According to wire service reports, Hezbollah has fired more than 1,500 such rockets this month. Unlike advanced missiles , Katyushas lack systems to guide them to their targets once airborne . Since the rockets can only be aimed from their firing platforms, they have been denounced by groups such as Human Rights Watch as indiscriminate terror weapons that disproportionately strike civilians. Human Rights Watch has also expressed concerns about Israel's conduct, noting that its airstrikes have killed many civilians.

The new defensive technologies could give Israel a way to respond to militants' attacks without going on the offense .

Since it found itself on the front lines of Saddam Hussein's launches of long-range Scud ballistic missiles during the 1991 Gulf War, Israel has spent heavily to buy Patriot units and to develop another long-range defense known as the Arrow -- whose overall cost is likely to be about $2 billion, according to the Federation of American Scientists, a Washington research group.

Neither the Patriot nor Arrow antimissile system was designed to counter small rockets, however.

Asked about the Patriot units Israel has deployed near the northern port city of Haifa, where at least eight Israelis have been killed in rocket strikes, an Israeli defense ministry spokeswoman, Rachel Naidek Ashkenazi, said the Patriots were sent so their radar sets could warn of approaching attacks -- not as a defense.

Against Hezbollah's rockets, she said, ``There is no system in the world that can deal with this type of threat." Patriots have also been positioned near Tel Aviv, Israel's commercial center.

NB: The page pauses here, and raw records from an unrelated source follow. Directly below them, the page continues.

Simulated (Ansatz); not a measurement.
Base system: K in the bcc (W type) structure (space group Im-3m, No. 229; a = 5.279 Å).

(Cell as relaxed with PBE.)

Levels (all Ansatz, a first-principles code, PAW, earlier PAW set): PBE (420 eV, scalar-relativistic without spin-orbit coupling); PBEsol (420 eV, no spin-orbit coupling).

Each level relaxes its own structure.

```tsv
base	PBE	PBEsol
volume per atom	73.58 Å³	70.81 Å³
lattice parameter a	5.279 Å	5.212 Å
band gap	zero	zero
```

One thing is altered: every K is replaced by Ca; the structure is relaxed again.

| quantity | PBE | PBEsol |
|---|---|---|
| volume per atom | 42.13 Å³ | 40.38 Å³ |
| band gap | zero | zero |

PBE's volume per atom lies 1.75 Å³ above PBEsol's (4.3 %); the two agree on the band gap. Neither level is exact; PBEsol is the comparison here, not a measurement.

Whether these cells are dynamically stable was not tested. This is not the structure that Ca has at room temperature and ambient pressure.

Philip Coyle, a former chief weapons testing officer for the Pentagon who is now an adviser to the Center for Defense Information, said Israel could press its Patriots into service at least to defend against a single rocket streaking toward a populated area. But Hezbollah has thousands of weapons to fire, he said, which could overwhelm the Patriot defense.

``An analogy is that if I throw a rock at you, and give you fair warning, and loft it up where you can see it, you might be able to bat it away," Coyle said. ``If I throw hundreds of rocks at you at once, without warning, you'll have to be really, really fast to knock them all down. Like Superman dodging raindrops."